A Semester in Review
I’m not proud of the work I’ve done this semester. And since this is a blog, I will tell you exactly why. With headings and all. It’s just one of those blog housekeeping things that needs doing.
I haven’t been very focused. I love what I’m doing in uni, I just keep forgetting that fact. I need to remember that these are the things I want to do. Things I actually need to focus on. I don’t think being a jack-of-all-trades matters if I’m not a good one. (Could’ve been a better one.)
To speak of more tangible things, i.e. my results, I don’t think I failed my exams. At least, I hope not. I am still scared, though. More scared than I ever have been. I’ll end that thought there. Need to think of happier things. Like going home.
Completely stalled. Except for this blog. The funny thing is that I like this blog more than I thought I would.
I mean, I try to write in a way that makes it easy for me to figure out what I was thinking. And I like reading back. I’ve also said this before so…moving on.
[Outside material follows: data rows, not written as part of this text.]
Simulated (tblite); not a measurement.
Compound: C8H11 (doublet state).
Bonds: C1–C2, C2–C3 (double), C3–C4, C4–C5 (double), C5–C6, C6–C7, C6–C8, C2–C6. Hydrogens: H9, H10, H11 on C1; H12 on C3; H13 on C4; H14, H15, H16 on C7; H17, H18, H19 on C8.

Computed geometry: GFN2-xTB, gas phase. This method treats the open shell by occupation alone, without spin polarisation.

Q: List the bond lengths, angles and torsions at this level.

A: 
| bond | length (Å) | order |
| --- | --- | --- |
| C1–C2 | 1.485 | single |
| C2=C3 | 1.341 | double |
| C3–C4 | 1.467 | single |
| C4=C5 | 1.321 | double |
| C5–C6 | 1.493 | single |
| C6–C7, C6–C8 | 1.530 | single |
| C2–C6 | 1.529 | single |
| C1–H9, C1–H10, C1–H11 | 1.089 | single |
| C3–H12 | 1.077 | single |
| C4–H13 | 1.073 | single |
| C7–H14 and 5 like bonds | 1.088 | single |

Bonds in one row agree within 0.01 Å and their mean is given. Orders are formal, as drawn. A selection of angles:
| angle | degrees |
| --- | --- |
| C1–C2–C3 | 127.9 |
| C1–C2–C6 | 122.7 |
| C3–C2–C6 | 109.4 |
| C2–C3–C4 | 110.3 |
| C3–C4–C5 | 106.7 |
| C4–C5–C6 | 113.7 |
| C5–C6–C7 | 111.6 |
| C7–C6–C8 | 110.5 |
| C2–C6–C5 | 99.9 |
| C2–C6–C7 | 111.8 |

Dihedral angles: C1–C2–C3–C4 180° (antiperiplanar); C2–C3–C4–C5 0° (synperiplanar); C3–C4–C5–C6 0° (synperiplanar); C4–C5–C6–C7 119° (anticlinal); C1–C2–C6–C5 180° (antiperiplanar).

I tried loads of new things. Discovered I didn’t particularly like half of them. Perhaps less of my time should be allocated to the attempt of new things when I have barely moved in the endeavours most important to me (see above).
I have discovered quite a bit about myself. I used to think I was more of an oak when it came to problems. Facing things head on and risking being blown away and all that. This idea was rubbing away in the past years. It was completely demolished this semester.
I run. And I run fast. In other words, I play the game that takes the least energy to play. I have to decide if this is a good thing. I mean, it would be bad if I did it for everything but I don’t. It’s only with people that I run. I am terribly good at it, though.
Random thought of the day: I can’t swallow some people’s philosophy on money. I thought of this as I bought presents for my family (one of those things I just like to do) and was trying to decide if chocolate waffle balls were worth it. When some people say that money is worth the experience, I would agree with them…to an extent. The thing is, I don’t think it’s fair of them to judge what should be considered a worthwhile experience.
You know what I think a worthwhile experience is? Sitting in a new library. Yep. I’m a daredevil.
Also, calling someone cheap is almost always derogatory. The sort of thing you would have to persuade someone out of. Calling someone out on spending too much money, on the other hand, is marked with a tinge of jealousy. I’m not sure that’s entirely fair. Because you know what a new experience could be? Poverty. Living hand-to-mouth. And it’s entirely free!
Perhaps I’m being unkind here (unless my sarcasm escaped unnoticed). Still, it must be terribly hard on them to consider that life could maybe, possibly be hard.
“Why be negative? Money was meant to be spent.”
And on a rainy day such as this, I think of ants and grasshoppers.
I suppose I’m the one at the disadvantage here because they don’t live with the worry that there might, one day, not be enough. Maybe they’ve never had the thought nagging at the back of their minds as they grew up. So, I guess, that would be 2 counts against the cheap – putting up with un-understanding spendthrifts and depriving ourselves. (I honestly think I could count the former as more difficult.)
I could also add a disclaimer here that I do spend money, I do count myself lucky to be considered privileged, etc., but that’s all trite and meaningless in the end. Where people stand in cement is where they usually stand for life. Plus, it’s not a terribly mind-blowing thought to put in words; I’m not planning on changing the world with this piece. (I very rarely plan on changing the world.) I’m just going off on one of my “empathy” tangents. The whole I-wouldn’t-mind-if-you-sat-in-my-head-and-watched-it-whir-for-a-day because I like understanding and I like the idea that understanding people makes things much more livable.
Either way, I have worked and saved for the presents to take home. Literally half my suitcase is packed with things for my family. That’s exciting.
I’m going home!
P.S. Ignore errors for now. I forgot I was supposed to be packing as I fell down the rabbit hole known as the Internet.